The Presbyterian school is doing well.
While the people in habits and customs are generally similar to the other Pueblos, they are very tenacious in holding to their ancient faith, and, while manifesting the same desire for educational aid and agricultural implements, they wish to hold to their old religion and desire to worship after the manner of their fathers, adopting only such parts of the white man’s ways as will be of practical use to them. The Zuñi, in common with all other Indians, are very superstitious, and regard with great fear a supposed witch. It is the common belief that a person charged with witchcraft brought before the caciques for trial, if found guilty is promptly executed in an extremely cruel manner. It is also believed that a persistent thief is regarded as beset of the devil and his fate is much the same as that of the witch. Stories are told of the execution of an old woman in 1890 who was charged with bringing a plague of grasshoppers into the valley, and of the killing of her son. The place of execution is said to be a little, low adobe annex to the old Catholic church on its southwest corner. It would seem as if the government ought to investigate these reports.

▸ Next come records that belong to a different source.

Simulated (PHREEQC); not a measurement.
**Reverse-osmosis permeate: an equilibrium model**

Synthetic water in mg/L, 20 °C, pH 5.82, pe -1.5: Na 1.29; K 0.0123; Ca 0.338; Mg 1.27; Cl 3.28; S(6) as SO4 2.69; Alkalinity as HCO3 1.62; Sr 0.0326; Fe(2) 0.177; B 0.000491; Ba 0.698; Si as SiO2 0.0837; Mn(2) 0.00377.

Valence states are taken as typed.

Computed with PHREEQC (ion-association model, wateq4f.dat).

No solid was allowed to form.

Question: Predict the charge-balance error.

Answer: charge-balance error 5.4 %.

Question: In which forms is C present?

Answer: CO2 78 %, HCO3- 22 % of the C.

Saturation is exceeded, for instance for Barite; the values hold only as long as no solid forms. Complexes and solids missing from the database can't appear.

Indians are living in neighboring pueblos in exile, according to common report, having been charged with witchcraft. There are certain white men who are reported to have seen executions such as indicated above. It is also a matter of report that these Indians pursued and shot down two Mexicans, well known for their sobriety and industry, on account of some possible connection with the stealing of horses supposed to have been stolen by Mexicans or white men.
The force and power of the United States should be made clear in a proper and dignified way. No one outside known what they do within the pueblos of New Mexico in the matter of administering their laws, and it is important that the United States government should understand it.